Double Integral of an Absolute Value Function

Teg Veece

I'm just wondering if it's possible to get the double integral of an absolute value function.
Something like : \int \int abs(x-y)dxdy

If it was \int abs(x-4) dx with limits from - infinity to + infinity then I know you would basically split it up into 2 separate equations:
\int (x-4) dx limits from 4 to + infinity and \int -(x-4) dx limits for - infinity to 4

But when you change the constant (in this case 4) for a variable (y) I've no idea what to do.

Anyone able to help?

Michael Collins

Hey Teg Veece.

Your approach to the simplier integrals with the constant, e.g.

[latex] \displaystyle \int |x-4| \;\hbox{d}x [/latex]

extends to this case too, although it is a bit more complicated.

First you'll have to find the area of the xy plane where the integrand, without the absoulte value, is positive, i.e.

[latex] \displaystyle (x-y)>0 [/latex].

Then you integrate your function (without the absolute value) on this space. Then you repeat for the case where the function is negative, you'll get a negative area but just take the positive value and add it too the previous result*. This is exactly the same as you have said in your post for the simplier kind involving a constant.

So have a go at this:

1. Find the region of the xy where the function x - y is positive.
2. Integrate the function on this space (for this you'll need to know how to integration over non-rectangular spaces - if you have trouble here, just post back with your answer to the first part and we'll take it from there).

*In this case since your integrand is even about a line in the xy plane (what line?), you can just get the first result and double it.

Teg Veece

Thanks, Michael.

Let me have a think about the problem again with this new info and I'll see what I can come up with.

How did you post equations like that?

Michael Collins

No problem.

To make those equations you have to know a bit of LaTeX .

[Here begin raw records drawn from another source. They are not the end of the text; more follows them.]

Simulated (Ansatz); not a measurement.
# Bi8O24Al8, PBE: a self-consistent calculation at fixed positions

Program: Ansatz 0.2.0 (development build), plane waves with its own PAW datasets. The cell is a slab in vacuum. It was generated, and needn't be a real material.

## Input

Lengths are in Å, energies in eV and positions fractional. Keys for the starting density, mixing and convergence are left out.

To display this [latex] \int_{0}^{1} x^{2} \; dx [/latex] you'd write

[PHP][latex] \int_{0}^{1} x^{2} \; dx [/latex][/PHP]

where

1. the [latex ] and [/latex ] commands start and end the LaTeX environment, you put your maths inside of these.
2. \int makes the integral sign
3. _{something} puts that something on the bottom of the integral (this can be used to subscript variables too e.g. x_{something} gives [latex] x_{something} [/latex]
4. Similarly ^{something} puts "something" on the top of the integral sign or variable
5. x^{2} is an example of this last point
6. \; adds a small space at the end of the integrand before the "dx" bit.

if you want a large equation, like the ones in my previous post include this:

\displaystyle

after the first [latex ] command.

There's a huge amount of stuff on LaTeX out there, see:

http://www.latex-project.org/

and a boards.ie thread with more info

http://www.boards.ie/vbulletin/showthread.php?t=2055679780

Teg Veece

Right, well I've had a think about the problem a bit more and I understand what you said about identifying where the function inside the absolute value bars becomes negative and then use non-rectangular integrals if necessary. It makes perfect sense.

I'm struggling though trying to apply it to my equation. Maybe it can't be done.

So I have a function that takes 2 locations as an input and returns a scalar value that relates the two inputs. What I want to do is change the function so that instead of taking in two points, it takes in two line segments and returns the path integral along those segments.

An example of the equation is:

[latex] f(x_1,x_2) = sin(d) [/latex]

[latex] d = |x_1 - x_2| [/latex]

So d is the distance between the locations x1 and x2.

Basically I'm trying to evaluate:
[latex] \int \int sin(|x_1 - x_2|) dx_1dx_2[/latex] and the limits are the start and ending points of the line segments.

The inputs are 2D locations (ie x_1 has 2 components). I've solved this before by using a quadrature but I was hoping that there might be an analytical solution.
Is there?

Teg Veece

I think I've worked out how to get the 2D data into the integral (you just express the y component in terms of x using the parameters of the line).

So if the two line segments have equations:
[latex]y_1=m_1x_1+c_1[/latex]
[latex]y_2=m_2x_2+c_2[/latex]

then I think the integral formula becomes something like:

[latex]\int \int sin(\sqrt [(x_1-x_2)^2+(m_1x_1+c_1 - (m_2x_2+c_2))^2]) \; dx_1 \; dx_2[/latex]

Unfortunately, this looks intractable. Have I hit a dead end or is there a different way of approaching the problem?